How To Effectively Deal With Toddler Tantrums

If you have ever been in the path of “Tantrum Toddler,” you know all too well that we are not talking about a Sci-Fi movie!

I can hear the gnarling and gnashing of teeth and the high pitched tones of anarchy twirling in my head, just thinking about Tantrum Toddler!

So what can you do to ward off “Tantrum Toddler”? Here are a few suggestions.

Ready Steady Calm

Instead of raising your voice for the “NO, QUIT IT, STOP IT” moment, simply speak with a calm, objective, but authoritative voice.

This tone allows you to set the tone for teaching your child about how the world works but in helpful, mannerly, and expected actions. This will take some time, but it will pay off. One day you will find that you no longer have to say: No shoes on the couch. Totes are not sledding for stairs. Keep all the chair legs on the floor. Bathtubs are not for science experiments.

By the way, this one still works with my teenage daughters, just saying!

ReDirect

This one may take some practice, but you can do it! You know the minute you think you are in the clear to go to bed? Bath’s done, hair brushed, teeth brushed, and you’re tucking into bed when “Toddler Tantrum” says, “Play!” You have one of two options here run screaming or affirm and redirect. You simply say, “Yes, we will have so much fun playing tomorrow. I can’t wait! You dream of the games we will play. What fun! Sweet dreams, my love!” So, in essence, you have affirmed what your toddler has said, but redirect the focus to tomorrow.

Imagination Station- Move Over

Or take a quick minute, go meet your child at the imagination station. Yes, that means you will have to use your imagination just a bit. Take a minute to imagine with your child about what you will play tomorrow. Will you be pirates sailing the high seas or a princess?

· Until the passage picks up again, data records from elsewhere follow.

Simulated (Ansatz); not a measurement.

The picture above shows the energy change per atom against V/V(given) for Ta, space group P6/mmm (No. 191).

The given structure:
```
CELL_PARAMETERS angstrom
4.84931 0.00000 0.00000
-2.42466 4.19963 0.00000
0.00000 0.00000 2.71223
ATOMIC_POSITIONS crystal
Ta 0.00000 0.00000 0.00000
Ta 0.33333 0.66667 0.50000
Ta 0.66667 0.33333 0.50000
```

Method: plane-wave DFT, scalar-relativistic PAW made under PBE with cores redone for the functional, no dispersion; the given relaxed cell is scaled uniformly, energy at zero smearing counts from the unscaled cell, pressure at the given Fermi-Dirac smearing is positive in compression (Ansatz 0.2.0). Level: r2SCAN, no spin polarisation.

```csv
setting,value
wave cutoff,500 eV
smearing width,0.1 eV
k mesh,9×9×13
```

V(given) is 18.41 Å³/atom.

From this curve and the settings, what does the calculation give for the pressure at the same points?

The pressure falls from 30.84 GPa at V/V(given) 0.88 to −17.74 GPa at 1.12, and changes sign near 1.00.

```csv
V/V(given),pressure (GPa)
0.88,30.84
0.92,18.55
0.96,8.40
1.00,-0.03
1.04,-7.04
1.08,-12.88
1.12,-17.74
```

This works great anytime you want to distract your child from evolving into “Tantrum Toddler” and gives them time to stay in a comfortable place while you come up with a game plan.

Play Ball

So, by now, you know that “Toddler Tantrum” shows no mercy! Kool-Aid on the carpet because your dog was thirsty, toothpaste on the couch to hold the army man on the cliff, markers on the wall to draw an amp for Dora, toys stuck in the toilet as you hear “Submarine launch!” So as much as you want to yell “NO!”, “STOP IT!” or “QUIT IT!” Take a deep breath and offer a related option- granted, it may take some creativity. But offer an alternative activity. For example- Fill the bathtub or large bowl for the submarine launch, leave blank paper out for drawing maps, tell the army that the tub is a great place to hang out on the walls, or how the dog just has to have Kool-Aid in a bowl.

Toy Story

Toys, my friend, can help with just about any pre “Toddler Tantrum” mitigation measure. Kids are usually immersed in play and do not want to stop. So when it is time to eat dinner, take a bath, get ready for school, or any activity that interrupts play, children often get upset. So ask what toys they want to take along. You can even ask what they are playing and carry the game into the activity that interrupts play. Toddler Tantrum avoided

Look What I can do

This one is probably one of my favorites. He won’t come to the sink to brush his teeth before bed. Remember- how independent toddlers want to be? Toddler Tantrum would not want you picking her up and making her brush her teeth.

Tell her she can either walk to the sink by herself or you’ll carry her to the sink. Remember – not letting him do it himself is a punishment all its own. Give her a chance to comply; if that doesn’t work, then do the old counting trick, warning her of the consequences. Warn again before three, and if it’s still no go, then just calmly do what you said you would. On a good day, thank her for listening when she cringes before the prospect of not doing something all by herself.

What’s Next

Want to leave the playground without setting off the next attack of Tantrum Toddler? Start prior to letting your child know you are leaving. Find or think of favorable circumstances that will help in your movement from eh park to home. This allows you to focus your child on what is next. Maybe there is a dog nearby that the kids would want to say hi to or see if they could pet or talk about the fun activity you will do at home. Can the game your child is playing be played at home, is there be yummy pasta or ice cream? Really talk up the next activity, but be sure you follow up on it. Don’t give Tantrum Toddler and opportunity to resurface!